Friday, June 19, 2009

Hours Passed : Forlorn Chairs

I wonder if any one else ever sees their days as a series of chair sits; as a movement from one sedentary session to another. One sits in one's car or bus or subway or boat. One moves to one's desk before one's computer or snags a seat at the back of a classroom. One maybe takes a bathroom break... One shuffles on to one's lunch and sits at the corner cafe or on a cafeteria bench. One moves back to one's desk. One gets back into one's car or bus or subway or boat. One lands home at the dinner table and passes another meal. One plops down on one's sofa to catch a sitcom or into one's bed to read a chapter before falling into the longest sedentary session of all... sleep. And the cycle of sitting begins the next morning, just as it did the day before.

In all these stages, are we missing out on an opportunity, is our time better sat elsewhere? As Billy Collins observes, we're in need of some pause for the sake of remembering...
You see them on porches and on lawns
down by the lakeside,
usually arranged in pairs implying a couple

who might sit there and look out
at the water or the big shade trees.
The trouble is you never see anyone

sitting in these forlorn chairs
though at one time it must have seemed
a good place to stop and do nothing for a while.

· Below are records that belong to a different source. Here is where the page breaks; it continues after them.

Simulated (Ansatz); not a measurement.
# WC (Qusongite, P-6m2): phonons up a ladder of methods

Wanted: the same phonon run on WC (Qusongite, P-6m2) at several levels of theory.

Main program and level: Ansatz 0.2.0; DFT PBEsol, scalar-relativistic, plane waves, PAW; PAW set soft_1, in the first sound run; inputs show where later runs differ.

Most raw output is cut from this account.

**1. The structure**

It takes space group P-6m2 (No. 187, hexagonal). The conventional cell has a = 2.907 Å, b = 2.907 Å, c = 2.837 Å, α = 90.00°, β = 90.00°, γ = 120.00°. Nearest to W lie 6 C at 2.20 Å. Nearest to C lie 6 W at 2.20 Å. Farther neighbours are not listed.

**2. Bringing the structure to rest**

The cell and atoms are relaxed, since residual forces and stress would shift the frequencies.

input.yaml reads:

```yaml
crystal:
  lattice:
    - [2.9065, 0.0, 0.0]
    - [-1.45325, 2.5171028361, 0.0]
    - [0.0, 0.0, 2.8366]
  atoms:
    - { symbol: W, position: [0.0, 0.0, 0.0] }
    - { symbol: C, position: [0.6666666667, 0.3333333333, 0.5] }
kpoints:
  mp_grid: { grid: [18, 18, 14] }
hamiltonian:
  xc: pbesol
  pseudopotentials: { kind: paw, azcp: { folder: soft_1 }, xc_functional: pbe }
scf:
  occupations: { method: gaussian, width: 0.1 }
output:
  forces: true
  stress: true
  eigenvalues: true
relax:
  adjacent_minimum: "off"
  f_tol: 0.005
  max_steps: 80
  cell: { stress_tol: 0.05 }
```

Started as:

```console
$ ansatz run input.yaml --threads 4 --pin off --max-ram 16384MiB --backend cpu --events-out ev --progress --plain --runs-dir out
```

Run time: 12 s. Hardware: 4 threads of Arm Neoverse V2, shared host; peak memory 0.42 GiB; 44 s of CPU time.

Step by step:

Sometimes there is a little table
between the chairs where no one
is resting a glass or placing a book facedown.

It might be none of my business,
but it might be a good idea one day
for everyone who placed those vacant chairs

on a veranda or a dock to sit down in them
for the sake of remembering
whatever it was they thought deserved

to be viewed from two chairs
side by side with a table in between.
The clouds are high and massive that day.

The woman looks up from her book.
The man takes a sip of his drink.
Then there is nothing but the sound of their looking,

the lapping of lake water, and a call of one bird
then another, cries of joy or warning—
it passes the time to wonder which.

- The Chairs That No One Sits In

Tuesday, June 9, 2009

Cloudy Symbols : Dormant Dream

Print by Ellie Annan

Until recently, I thought a dream might die, might pass like the shedding of a skin or the molting of a feather - natural, painless. When your dream becomes exhausting, you have to wonder whether it isn't just the most giant relief to finally release it into the ether.

It seems, however, the death of a dream is rather like the Master's visit to Moscow - an inescapable debt that eventually must be collected. The dream demands to be mourned and the shallow hole it leaves behind must be acknowledged. You can't pretend it was never there. The letting go of the frustration and rejection also means the letting go of living in the richness of creative space; means letting go of dwelling with the muse. The acceptance of surface-scratching victories in the day-to-day means you've given up somewhere else. No one would argue it wasn't necessary. In our tight-lipped circle, preservation of sanity is something done behind closed doors in a controlled environment. A sound bite over coffee or a confession between forkfuls of salad is fine. But no one really wants to see you hanging by a thread.

And then the question is, what now? Presuming most people want to find a way to leave their positive mark on the world before their time is through, you have to get a new dream when the old one doesn't work out. The greatest poet who ever lived was younger than I when he died, yet his understanding of the treacheries of time were far beyond what his 25 years permitted. He wondered aloud the fears we face and touched upon an age-old race to figure it out and gulp it down as time marches on.
WHEN I have fears that I may cease to be
Before my pen has glean'd my teeming brain,
Before high-piled books, in charact'ry,
Hold like rich garners the full-ripen'd grain;
When I behold, upon the night's starr'd face,
Huge cloudy symbols of a high romance,
And feel that I may never live to trace
Their shadows, with the magic hand of chance;
And when I feel, fair creature of an hour!
That I shall never look upon thee more,
Never have relish in the faery power
Of unreflecting love;—then on the shore
Of the wide world I stand alone, and think,
Till Love and Fame to nothingness do sink.
- When I Have Fears by John Keats (1818)

Monday, June 1, 2009

Voila! : My Scars

My appendicitis scars turn a year old today. With the unlikely set of events the particularly pesky appendix yielded, this was a perilous journey but what a difference a year makes! Thus, an offering from literature's smallest, most fearless heroine seems particularly apropos. Like Madeline, we should all be so brave as to look fear in the face and say "pooh-pooh."
In an old house in Paris that was covered with vines lived twelve little girls in two straight lines. In two straight lines they broke their bread and brushed their teeth and went to bed. They smiled at the good and frowned at the bad and sometimes they were very sad. They left the house at half past nine in two straight lines in rain or shine — the smallest one was Madeline.
That's all there is. There isn't any more.